A city in central Kansas.
(PF-45: dp. 1,430; l. 303'11"; b. 37'6"; dr. 13'8"; s. 20; cpl. 190; a. 3 3", 2 dct, 1 dcp. (h.h.), 8 dcp.; cl. Tacoma)
Hutchinson (PF-45), originally .designated PG-153, was launched 27 August 1943 toy Consolidated Steel Corp., Los Angeles, Calif., under Maritime Commission contract; sponsored by Mrs. A. T. Cole; and commissioned 3 February 1944, Comdr. C. H. Stober, USCG commanding.
The frigate engaged in shakedown training until 13 April 1944, and departed San Pedro 30 April for the southwest Pacific. She arrived via Pearl Harbor at one of the most important bodies of water in the Pacific area, Leyte Gulf, 10 November. There Hutchinson took up escort and patrol duties among the many transports supporting the landing. During her stay off Leyte the ship engaged in several battles with attacking Japanese aircraft. Hutchinson sailed for Fremantle, Australia, via New Guinea, 30 November 1944.

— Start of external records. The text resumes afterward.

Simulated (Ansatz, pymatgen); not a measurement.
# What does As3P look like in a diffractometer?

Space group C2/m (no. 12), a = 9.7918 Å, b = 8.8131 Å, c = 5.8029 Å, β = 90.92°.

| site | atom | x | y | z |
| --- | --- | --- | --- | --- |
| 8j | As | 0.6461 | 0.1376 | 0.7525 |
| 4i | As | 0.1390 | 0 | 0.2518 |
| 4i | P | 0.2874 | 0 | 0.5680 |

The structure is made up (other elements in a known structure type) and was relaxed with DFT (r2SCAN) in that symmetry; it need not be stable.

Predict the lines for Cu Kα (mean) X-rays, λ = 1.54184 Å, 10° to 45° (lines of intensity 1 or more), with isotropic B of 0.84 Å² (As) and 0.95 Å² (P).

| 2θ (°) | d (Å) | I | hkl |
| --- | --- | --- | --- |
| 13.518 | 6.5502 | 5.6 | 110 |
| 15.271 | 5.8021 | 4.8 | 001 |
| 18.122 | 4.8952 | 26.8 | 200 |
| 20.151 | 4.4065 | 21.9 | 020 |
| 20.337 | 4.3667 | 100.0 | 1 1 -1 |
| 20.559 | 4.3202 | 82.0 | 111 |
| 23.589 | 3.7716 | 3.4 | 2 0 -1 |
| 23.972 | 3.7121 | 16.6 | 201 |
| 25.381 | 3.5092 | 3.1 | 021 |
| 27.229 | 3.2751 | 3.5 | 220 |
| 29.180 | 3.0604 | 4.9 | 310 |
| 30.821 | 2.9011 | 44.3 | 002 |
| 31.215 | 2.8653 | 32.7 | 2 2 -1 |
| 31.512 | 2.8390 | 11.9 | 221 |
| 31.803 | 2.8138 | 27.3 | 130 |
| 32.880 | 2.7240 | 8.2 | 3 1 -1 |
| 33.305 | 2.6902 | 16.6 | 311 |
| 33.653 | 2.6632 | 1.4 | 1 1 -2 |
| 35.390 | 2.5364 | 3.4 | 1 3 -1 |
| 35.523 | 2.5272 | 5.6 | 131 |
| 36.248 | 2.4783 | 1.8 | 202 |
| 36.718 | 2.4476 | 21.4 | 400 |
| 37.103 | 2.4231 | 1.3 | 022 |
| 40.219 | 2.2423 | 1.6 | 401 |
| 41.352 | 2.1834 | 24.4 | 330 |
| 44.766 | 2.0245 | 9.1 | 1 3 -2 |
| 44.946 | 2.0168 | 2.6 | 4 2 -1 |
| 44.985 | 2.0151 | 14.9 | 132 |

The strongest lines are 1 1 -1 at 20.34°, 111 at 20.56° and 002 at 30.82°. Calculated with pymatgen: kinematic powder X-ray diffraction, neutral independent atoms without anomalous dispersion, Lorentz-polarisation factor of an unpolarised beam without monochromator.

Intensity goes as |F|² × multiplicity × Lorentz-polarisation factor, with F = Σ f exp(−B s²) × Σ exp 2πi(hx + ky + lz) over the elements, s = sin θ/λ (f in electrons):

Assigned to the submarine base, Fremantle, for training duty with submarines, Hutchinson remained in Australia until 27 August 1945. Departing for the United States, she touched at Manus and Pearl before arriving Terminal Island, Calif., 10 January 1946. Here she converted to a weather ship. Following conversion, she proceeded to Seattle and got underway 6 February 1946 for weather station A in the northern Pacific. After performing the demanding and essential task of weather picket for two separate periods, Hutchinson sailed to San Francisco and decommissioned 15 April 1946. She was then recommissioned a Coast Guard vessel on loan from the Navy, and sailed westward to take up her weather ship duties once more. After two more such cruises, Hutchinson arrived Seattle in early September and decommissioned 23 September 1946.
Hutchinson was stricken from the Navy List 29 October 1946 and was sold to Mexico 24 November 1947. She served the Mexican Navy as California until scrapped in June 1964.
Hutchinson received two battle stars for World War II service.